Textual Similarity

This notebook is designed to reproduce several findings from Andrew Piper's article "Novel Devotions: Conversional Reading, Computational Modeling, and the Modern Novel" (New Literary History 46.1 (2015), 63-98). See especially Fig 2 (p 72), Fig 4 (p 75), and Table 1 (p 79).

Piper has made his research corpus of novels available here: https://figshare.com/articles/txtlab_Novel450/2062002

We'll download it with wget:


In [ ]:
!wget https://ndownloader.figshare.com/files/3686778 -P data/

In [ ]:
%%capture
!unzip data/3686778 -d data/

Bag of Words (BoW) language model

Today we'll see our first, admittedly primitive, computational model of language called "Bag of Words". This model was very popular in early text analysis, and continues to be used today. In fact, the models that have replaced it are still very difficult to actually interpret, giving the BoW approach a slight advantage if we want to understand why the model makes certain decisions.
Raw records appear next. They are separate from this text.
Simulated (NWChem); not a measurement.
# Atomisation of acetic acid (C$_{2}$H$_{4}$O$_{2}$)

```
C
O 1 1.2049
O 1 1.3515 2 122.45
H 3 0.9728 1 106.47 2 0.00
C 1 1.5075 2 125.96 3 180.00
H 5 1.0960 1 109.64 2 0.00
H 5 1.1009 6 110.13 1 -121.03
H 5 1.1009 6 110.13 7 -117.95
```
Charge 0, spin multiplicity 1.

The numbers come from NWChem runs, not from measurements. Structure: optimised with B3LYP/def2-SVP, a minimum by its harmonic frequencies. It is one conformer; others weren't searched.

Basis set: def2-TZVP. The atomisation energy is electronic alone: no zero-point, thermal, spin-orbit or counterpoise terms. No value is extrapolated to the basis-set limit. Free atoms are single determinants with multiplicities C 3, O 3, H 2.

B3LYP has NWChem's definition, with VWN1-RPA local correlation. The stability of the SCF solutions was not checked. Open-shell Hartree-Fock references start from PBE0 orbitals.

Getting into the model we'll have to revisit Term Frequency (think Counter). We'll then see the Document-Term Matrix (DTM), which we've discusssed briefly before. We'll have to normalize these counts if we want to compare. Then we'll look at the available Python libraries to streamline this process.

Once we have our BoW model we can analyze it in a high-dimensional vector space, which gives us more insights into the similarities and clustering of different texts. We'll then get into Piper's analysis.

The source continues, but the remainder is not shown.